Cause-related marketing has been a part of the digital landscape for as long as the .org domain has been in use online. Charities learned early on how to adapt chat and text messaging as a channel for donations and how to adopt crowdfunding platforms for fundraising campaigns. They have also been active users of social media for awareness and membership recruitment since the early days of Facebook and Twitter.

Now, non-profits are expanding their use of digital channels in news ways, as seen among some of the recent Webby for Good works. The showcase is a collaboration between The Webby Awards and WP Engine highlighting projects created to promote social good.

Some of the recent Webby for Good honorees bypassed traditional cause-related marketing messages altogether and rather than create videos or events, experimented with guerrilla marketing techniques, building original apps and products. One fake escort-service site drew attention to the plight of sex workers, while a DIY electronic spy kit helped highlight threats to digital privacy.

Helping Heart

Agency: N=5

Charities to help the homeless are a fixture among cause-related marketing efforts, but the Dutch agency N=5 decided to take a high-tech approach to this social issue. The Amsterdam-based agency came up with the Helping Heart jacket after staffers saw an interview with Dutch queen Maxima where she noted the homeless need money for more than immediate needs. While searching for a way to facilitate meaningful donations, the group realized the increasingly cashless society made people less likely to give money to homeless people on the street.

The creatives came up with a design for a wireless payment system that allowed passersby to tap a credit card onto a patch on a homeless person’s coat instead of giving them cash. The sensor would channel a donation to an account that the coat wearer could then redeem for food, housing or other necessities at a local shelter, which administered the money.

In order to produce a prototype in only three weeks, N=5 built an app for mobile phones to process donations of one Euro every time the card was tapped on the coat and 3D printed components to house the receiving terminal on the coat. N=5 partnered with Stoelen Project, an Amsterdam shelter, and the financial company ABN-Amro to create the prototype.

The experiment drew attention and coverage from media around the world. Several companies, including Kickstarter, are working on an expansion of the program, aiming to produce the coats at scale and take Helping Heart’s concept worldwide.

Girls of Paradise, Mouvement du Nid

Agency: McCann Paris

McCann joined in the debate over a measure criminalizing the act of patronizing prostitution, where the Gallic attitude of tolerance had left out the clients’ responsibility from the debate over criminalizing prostitution. The agency partnered with Mouvement du Nid, an NGO that protects women from abuse and sex trafficking and found some sobering statistics in its research: due to abuse at the hands of clients and pimps, prostitutes had a mortality rate 40 times that of the French population average and 60% to 80% suffered from post-traumatic stress disorder.

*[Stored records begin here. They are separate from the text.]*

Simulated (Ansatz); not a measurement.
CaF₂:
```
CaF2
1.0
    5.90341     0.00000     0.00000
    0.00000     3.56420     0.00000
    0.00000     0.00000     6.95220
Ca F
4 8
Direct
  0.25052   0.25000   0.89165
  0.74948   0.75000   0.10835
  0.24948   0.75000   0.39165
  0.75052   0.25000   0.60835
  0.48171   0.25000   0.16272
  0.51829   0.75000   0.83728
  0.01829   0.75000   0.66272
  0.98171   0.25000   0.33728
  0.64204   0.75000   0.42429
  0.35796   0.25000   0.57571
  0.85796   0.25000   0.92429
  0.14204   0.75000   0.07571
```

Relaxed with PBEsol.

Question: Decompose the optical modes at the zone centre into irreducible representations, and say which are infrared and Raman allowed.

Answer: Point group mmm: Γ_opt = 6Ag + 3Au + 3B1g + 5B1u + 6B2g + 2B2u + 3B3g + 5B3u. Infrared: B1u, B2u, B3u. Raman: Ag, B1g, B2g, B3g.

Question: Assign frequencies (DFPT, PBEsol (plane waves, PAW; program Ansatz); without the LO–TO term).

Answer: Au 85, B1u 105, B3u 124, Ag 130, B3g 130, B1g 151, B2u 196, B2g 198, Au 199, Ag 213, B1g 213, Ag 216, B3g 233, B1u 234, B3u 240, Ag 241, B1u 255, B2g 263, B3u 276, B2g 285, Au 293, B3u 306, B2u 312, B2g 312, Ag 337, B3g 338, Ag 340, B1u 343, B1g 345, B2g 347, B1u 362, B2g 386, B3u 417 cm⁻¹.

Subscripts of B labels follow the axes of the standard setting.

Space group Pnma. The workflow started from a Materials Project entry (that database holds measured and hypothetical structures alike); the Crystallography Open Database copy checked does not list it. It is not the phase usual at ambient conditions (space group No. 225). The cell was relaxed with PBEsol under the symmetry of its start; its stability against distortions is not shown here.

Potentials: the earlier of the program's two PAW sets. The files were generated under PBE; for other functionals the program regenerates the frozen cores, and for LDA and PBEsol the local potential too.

 Based on that insight, the creatives targeted an awareness campaign to bring that fact to the clients’ attention: “to change the angle to say: if you pay for these services you’re guilty too, not a cool macho French man who’s doing something innocent and fun,” said Riccardo Fregoso, executive creative director.

It would have been easy to point fingers and demonize prostitutes and their clients, but after a couple of months of research—including interviews with prostitutes and clients—the McCann team decided to go for a factual approach, and let the women tell their own stories.

The group set up website and telephone line for a fake escort service called Girls of Paradise, where all the escorts shown were victims of violence, many of them murder victims. When prospective clients called to set up an appointment, they were routed to a call center staffed with former prostitutes who informed them their chosen woman would not be available and why, then engaged them in conversations about the reality of the prostitutes’ lot.

The women, who were volunteers, “were very galvanized by the experience,” said Fregoso. The men were often shocked and several said they would change their behavior. The campaign had a huge PR impact as well, with approximately 60 million media impressions without spending anything in media.

More importantly, said Fregoso, the campaign “created a true debate around the effective responsibility of clients” and affected the lobbying and discussions just before the passage of the law in 2016. Fregoso acknowledged that these guerrilla tactics could backfire if not executed carefully, but he added: “Is there a way to do something good and impactful without exposing yourself? Without personal involvement you can’t be effective.”

I See U, Space10

Agency: Great Works

Techies talk often about security and privacy in the digital age, so when it came time to start a conversation around the subject with this audience, the bar was set pretty high for Great Works. The agency hit the mark with a combination of high-tech and DIY.

Space10, an innovation hub co-owned by the retailer IKEA, sought out ideas from Great Works when it sponsored a series of exhibits and workshops at Trailerpark Festival, a 3-day arts and technology event. “The Spying Society” was one of the themes in Space10’s Trailerpark I/O series, and Great Works set out to do a project that would stir the audience and spark conversations about the idea of surveillance and privacy.

“It’s highly creative people, techy people. … It was a pretty high starting point,” said Christian Langballe, Creative Director. “We had to come up with more creative outputs.”

The output was an NSA-meets-Ikea kit that allows the user to assemble an antenna that can eavesdrop on nearby conversations, then turns snippets of sound into visual images and projects GIFs into a hand-held touchscreen. The kit used open source software, a ready-to-assemble parabolic microphone and a Rapsberry Pi, an affordable, credit-card sized computer favored by hobbyists and beginner coders. Following the instructions, the user could assemble a microphone, connect and run the computer, and start eavesdropping.

Privacy is “sort of scary to think about,’ said Langballe. People can have very extreme opinions about it, so this effort wanted to remain humorous and defuse some of the tension.

“We wanted to be somewhere in the middle and raise awareness and raise some questions. Make that easier to talk about, basically,” he said. “We didn’t want to answer questions, we wanted to raise questions.”

The kit was also purposely built to provoke a response in the user: “It was important to us that it look like an old school kit, something from Star Trek,” said Langballe. “When people see it, they get it.”

Great Works built a traveling exhibit with an “eavesdropping room” that included a large screen showing conversations and sounds picked up around the festival. The agency got the word out via influencers and social media and created a website with information on the project and a contact form to order kits.

The resulting contacts and conversations have helped Great Works build a database with a large amount of input that the agency is working to leverage in the future, said Langballe: “It’s a powerful tool and you have to be humble and respectful,” he said.

More than a thousand people preordered the kits and they ran out. Great works had not planned to put the kits into production, but Langballe said the agency has seen interest from a number of organizations as far away as the UK. Educators have noted the kits could serve as an introduction to technology and privacy issues for schoolchildren, he said. Conversations with various organizations are ongoing.